January 17, 2013
Ohio

Conneaut school’s idle wind turbine could end ‘green’ initiative

By MARK TODD | The Star Beacon | January 17, 2013 | starbeacon.com

CONNEAUT – Increasing dissatisfaction with a balky wind turbine may prompt the Conneaut Board of Education to scrap its three-year-old energy project.

At issue is a 600-kilowatt turbine erected next to Conneaut Middle School in 2010. The big machine was expected to provide 40 percent of the middle school’s electricity, but hasn’t operated consistently since its construction, officials have said.

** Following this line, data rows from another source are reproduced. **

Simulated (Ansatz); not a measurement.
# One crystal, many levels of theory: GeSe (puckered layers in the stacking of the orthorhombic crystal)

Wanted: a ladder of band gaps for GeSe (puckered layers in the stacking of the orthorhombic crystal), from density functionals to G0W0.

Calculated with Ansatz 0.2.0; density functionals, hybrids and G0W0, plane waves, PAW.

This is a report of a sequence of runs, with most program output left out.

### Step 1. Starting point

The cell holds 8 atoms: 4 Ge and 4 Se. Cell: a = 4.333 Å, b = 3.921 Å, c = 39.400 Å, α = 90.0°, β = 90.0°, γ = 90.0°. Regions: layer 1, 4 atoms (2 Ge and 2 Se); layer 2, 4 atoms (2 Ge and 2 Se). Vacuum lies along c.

Hydraulic problems have been blamed, and NexGen is reportedly involved in a lawsuit with a parts supplier, according to reports. The on-going court battle is why the turbine has not been fixed, school administrators have been told.

Enough is enough, board member Sonny Heinonen said at Tuesday’s meeting.

“Nothing is being done,” he said. “How long are we going to put up with it?”

Aside from a good-faith payment to NexGen when the deal was struck in 2009, the district has no money invested in the turbine. However, the all-electric middle school was bypassed when energy-efficient, natural gas boilers were installed in other school buildings because its power needs were supposedly met by the turbine, said Superintendent Kent Houston.

A few years ago, the Conneaut district embarked on a project to make energy improvements in its buildings to trim utility costs. Savings are guaranteed by the mechanical engineering company that did the retrofit.

With no end in sight to the turbine turmoil, board members may now be ready to explore a similar energy makeover for the middle school. Houston said he will investigate the cost of boilers at CMS.

“It’s in litigation,” said Christopher Newcomb, board president. “Nothing can be done to speed up litigation. Can we get something in there to save us money?”

The district is not legally bound to NexGen regarding the turbine except to buy the power it produces for a 10-year period. Cost of building the generator and then hooking it up to the middle school was borne by NexGen. The district did make a $9,500 payment to NexGen which will be refunded halfway through the contract period.

“We have no obligation to those people,” board member Mike Kennedy said. “We don’t owe those people anything.”

Messages left for a NexGen spokesman at the company’s Boulder, Colo., headquarters were not immediately returned Wednesday afternoon.

Shortly after the school turbine was erected, NexGen build a smaller, 400-kilowatt generator at the city of Conneaut’s sewage treatment plant. Aside from a few months in 2011 when a lightning strike knocked it out of service, the city’s turbine has worked well, officials have said.

At the time, the Conneaut turbines were touted as one of Ohio’s top energy projects of the year.

In other news, preliminary enrollment numbers show a slight gain in students at CMS and Lakeshore Primary School and a drop at Conneaut High and Gateway Elementary schools, Houston said. Some 574 students are enrolled at the high school, compared to 612 last year, he said. Gateway has 381 students, down 28 from 2011-2012.

Enrollment at CMS and Lakeshore has grow by just a handful of students, Houston said. School administrators will be double-checking the numbers because the district receives some $5,700 from the state for each student enrolled.